Vocalist and guitarist Susan Tedeschi, nine years older than Derek Trucks, formed her first band in 1994, and which released their debut album the following year. The Boston native and graduate in composition from the Berklee College of Music, began to attract attention through wide touring, including on the Lilith Fair tour in 1999, and then opening for well-known artists like John Mellencamp, B.B. King, Buddy Guy, Bob Dylan and the Allman Brothers Band. It was on one of those performances in 1999 that she met her future husband. They married in 2001. Meanwhile, she was enjoying a fair amount of commercial and critical success for her own solo albums, highlighting her vocals that are often reminiscent of those of Bonnie Raitt.
Although they have been married for 10 years now, Tedeschi and Trucks had not done an album together until now. Each kept their own band going, but they did frequently put in guest appearances on each other's tours. And there was a kind of ad-hoc touring band called Soul Stew Revival, combining members from Trucks and Tedeschi's bands, but which had not recorded. They appeared together last year on interestingly on a Herbie Hancock recording, a multi-artist production called the Imagine Project.
But in 2010 they decided to set aside their own individual bands, and concentrate on a joint group, appropriately named the Tedeschi Trucks Band, concentrating on original music. The group is a mixture of members from each of the spouse's bands, including Kofi and Otiel Burbridge from the Allman Brothers, plus keyboard man Tyler Greenwell from Tedeschi's band. They brought in veteran producer/engineer Jim Scott, who is known for his touch with quality roots rock, and recorded in their home state of Florida. The original material they did has a kind of classic Memphis soul sound, with Ms Tedeschi's strong vocals and Truck's slide guitar dominating. Trucks' tendency toward jazziness is kept in check. There's nothing really fancy about the music, with the songs covering familiar topics, though notably not much about cheating husbands or wives, and some tunes that seem influenced by African-American Gospel.
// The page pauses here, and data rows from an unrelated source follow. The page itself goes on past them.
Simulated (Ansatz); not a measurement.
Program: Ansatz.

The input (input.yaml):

Opening the generous hour-plus-long CD is one of its stronger tracks Come See About Me. The spotlight is rather evenly divided between Ms. Tedeschi's vocal and Trucks' slide guitar work. <<>>
One of the more laid back songs is Midnight in Harlem, co-written by Trucks and his band's lead vocalist Mike Mattison. <<>>
Showing the mix of Memphis soul and Gospel influence is another of the standout tracks Bound for Glory. <<>>
The more introspective side of the album comes out Simple Things, co-written by Trucks and Tedeschi. It has a bit more in common with singer-songwriters than Memphis soul. But it's nicely done. <<>>
There's an original song on the CD called Ball and Chain, not to be confused with the tune by the same name recorded by Janis Joplin. This song was co-written by Tedeschi, Trucks and Oliver Wood, the songwriter-guitarist brother of Chris Wood of Medeski, Martin and Wood. Oliver Wood also appears on the vocal. <<>>
On Derek Trucks' early, mostly-instrumental albums, he included some Indian influence. There is a touch of that on a fine track called These Walls, which features Alam Khan on the sarod. <<>>
There are a couple of instrumentals. One is called Shrimp and Grits, which is described as an "interlude." It's basically a funky groove that features both spouses on guitars. <<>>
Another highlight of the CD is Shelter, co-written by Tedeshi, Trucks and David Ryan Harris, who appears on the vocals. Lyrically, it's the exact opposite of a stereotypical blues song. It celebrates the faithfulness of one's significant other. <<>>
Though Susan Tedeschi and Derek Trucks have been marital partners for 10 years, and have sat in with each other's band on tour, the new CD Revelator is their first formal album together. And they have set aside their own individual bands to work together as a team. The musical rapport is obvious, and the result is a tasteful album with a kind of classic sound influenced by Memphis soul. My one complaint is that there is not a lot of variation in the sound, and sometimes, Derek Trucks' trademark slide guitar may not be the best match for certain songs. But the original material is quite good and the playing first-rate all around.
Our grade for sound quality is about a B-plus. Jim Scott is great with this kind of roots rock, but the sound is not as crisp as some of Scott's previous efforts, and the mix contributes somewhat to lack of variation in sound over the album.
It's nice to hear these two now-established blues-rock figures together on record for a whole album. The Tedeschi Trucks Band new CD should be a boon for their fans and perhaps win them quite a few more.